The Good Honeywell gets out from under the shadow of Nest by adding voice recognition to its new Wi-Fi Smart Thermostat with Voice Control. For the most part, it performs very well.

The Bad It costs $349. That's $100 more than the already pricey Honeywell Wi-Fi Smart Thermostat (without voice control) and its main competition, the second-generation Nest Learning Thermostat.

The Bottom Line The voice control options are extremely basic, and the price increase just doesn't match the value added. Save some cash and get the $249 model or a Nest.

Visit for details.

7.8 Overall
  • Features 9
  • Usability 7
  • Design 7
  • Performance 8

Review Sections

The $349 Wi-Fi Smart Thermostat with Voice Control is an intriguing new offering from Honeywell. While it is virtually identical to Honeywell's $249 Wi-Fi Smart Thermostat in design and functionality, the addition of voice control really sets it apart. Unlike some of its other key features, this one wasn't borrowed from Nest.

I think that's great. Unfortunately, I can't recommend it -- at least not yet. I really wanted the voice control to work, but instead it's very basic, and occasionally glitchy. That makes the extra $100 for this one feature seem excessive.

Most of us will also still grab our phones or walk over to the thermostat to change the temperature, which makes voice control a novelty by comparison. It's neat, but will it really improve your interaction with your thermostat? In most cases, no. Regardless, I like the idea and hope to see updates soon. Mostly, though, I found the tech a bit too simple, the functionality a bit too novel, and, therefore, the price much too high.

If you like Honeywell, I would recommend the $249 model without voice control. And if you aren't quite sold on the design, take a look at the Nest Learning Thermostat. Some of you will want to regularly give your thermostat verbal commands, and if you aren't scared off by the price, it isn't a bad choice at all. I can see this having more-practical applications for someone who cooks a lot, gets overheated, and doesn't want to grab a phone or adjust the thermostat with uncooked chicken on their hands. It also makes sense for people with mobility limitations. But for most people, the value just isn't there.

Colin West McDonald/CNET

The design of the Honeywell Wi-Fi Smart Thermostat is similar to the original, non-voice-enabled thermostat that came out earlier this year. They're both 3.5 inches by 4.5 inches by 0.75 inch. And the only obvious difference between the two is the color: the $249 model has a silvery finish, whereas the $349 model comes in black. Both are fine, but I do prefer the black.

Colin West McDonald/CNET

I really like the look of this thermostat. At a glance, you have access to the date and time, the system status (heat, cool, or off), and the indoor and outdoor temperature and humidity. The touch screen is responsive, and you can select among 15 different background colors (the $249 model offers 14). And if that isn't enough, you can customize further with 28 different background options and 28 different font colors.
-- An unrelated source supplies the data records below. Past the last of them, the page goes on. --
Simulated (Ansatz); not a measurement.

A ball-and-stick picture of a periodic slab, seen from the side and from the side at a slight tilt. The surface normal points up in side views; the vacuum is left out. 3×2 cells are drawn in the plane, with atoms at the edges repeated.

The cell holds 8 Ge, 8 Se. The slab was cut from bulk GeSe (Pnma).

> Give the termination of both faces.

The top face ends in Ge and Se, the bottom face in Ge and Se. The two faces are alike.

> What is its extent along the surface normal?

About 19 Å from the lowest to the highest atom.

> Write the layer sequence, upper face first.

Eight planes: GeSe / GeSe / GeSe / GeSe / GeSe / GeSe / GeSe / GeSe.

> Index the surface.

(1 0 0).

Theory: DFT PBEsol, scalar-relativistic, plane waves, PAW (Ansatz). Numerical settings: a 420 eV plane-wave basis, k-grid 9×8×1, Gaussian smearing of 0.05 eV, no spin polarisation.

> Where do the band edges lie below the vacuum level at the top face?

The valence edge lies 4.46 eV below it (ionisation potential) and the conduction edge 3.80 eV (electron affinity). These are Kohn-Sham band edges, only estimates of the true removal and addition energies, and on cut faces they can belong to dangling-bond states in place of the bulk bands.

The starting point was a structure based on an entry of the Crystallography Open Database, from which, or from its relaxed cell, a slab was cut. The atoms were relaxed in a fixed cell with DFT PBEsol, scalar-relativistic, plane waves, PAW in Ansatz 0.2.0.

This small thermostat boasts a large screen with a nice layout. But despite its sleek finish and abundant color options, it still has a pretty traditional feel to it. It depends on your preference, but the Nest Learning Thermostat remains the choice for those who prefer a more forward-looking design.

Nest offers similar features and capability, but it has a rounded design rather than rectangular and the home page displays one thing: the current temperature. This minimalist display will appeal to folks who want to stray from the classic thermostat look.

Installing this model was the same as installing the $249 model, so check out this how-to video for more details. And when in doubt, ask a professional or more-experienced friend for help.

Since my system at home doesn't have a C wire, which you need for power, I relied on the power cord provided with the review unit to get this thing running. A note: Most of the photos you see were taken in our office, where I mounted the thermostat on a thin wooden board and fed the power cord wires through a hole in the back. That way, you can see what it would look like "properly" installed. The power cord is not available for purchase.

The amount of time and effort you have to expend on setup will vary a lot depending on your HVAC system and your level of comfort with thermostat installations. Otherwise, I can tell you that this thermostat is designed for ease of use, thanks in large part to the responsive display and intuitive app.

This thermostat has more features than most, so you might expect it to be clunky, but it just isn't. The Wi-Fi setup and scheduling options are all extremely simple to adjust via step-by-step guidance. And the temperature itself is easy to read and adjust, whether you're on the go using the Honeywell Total Connect Comfort Web or mobile app (available for Android and iOS devices), standing directly in front of it using the touch screen arrows to make it warmer or cooler, or talking to it totally hands free.

Colin West McDonald/CNET

In addition to controlling the temperature directly from the app, you can also make scheduling changes and update the system status and the fan. The new voice control feature, which I'll discuss more in the next section, is also very straightforward. I wonder, though, how more than one voice control unit would fare in a larger home. If I tell one thermostat to make a temperature adjustment, would the other respond accordingly? Apparently not. The thermostats would only adjust simultaneously if they were within range to "hear" the same command.

The $249 model has pretty much all of the same features as the $349 model, and they work in much the same way. The Honeywell Total Comfort Connect app is compatible with this model, so remote access is unchanged, and both use Honeywell's Smart Response technology, which relies on algorithms to learn and adjust your usage over time. And you can also set schedules and program your thermostat to adjust for vacations or other temporary schedule changes.

Here's how the voice control works: you have to start every command with, "Hello, Thermostat." It may sound silly, but that's what triggers it to listen to your command. Otherwise, it would be picking up on different bits of conversation and thinking that you are trying to give it a command when you aren't. It responds with, "Hello! Please say a command."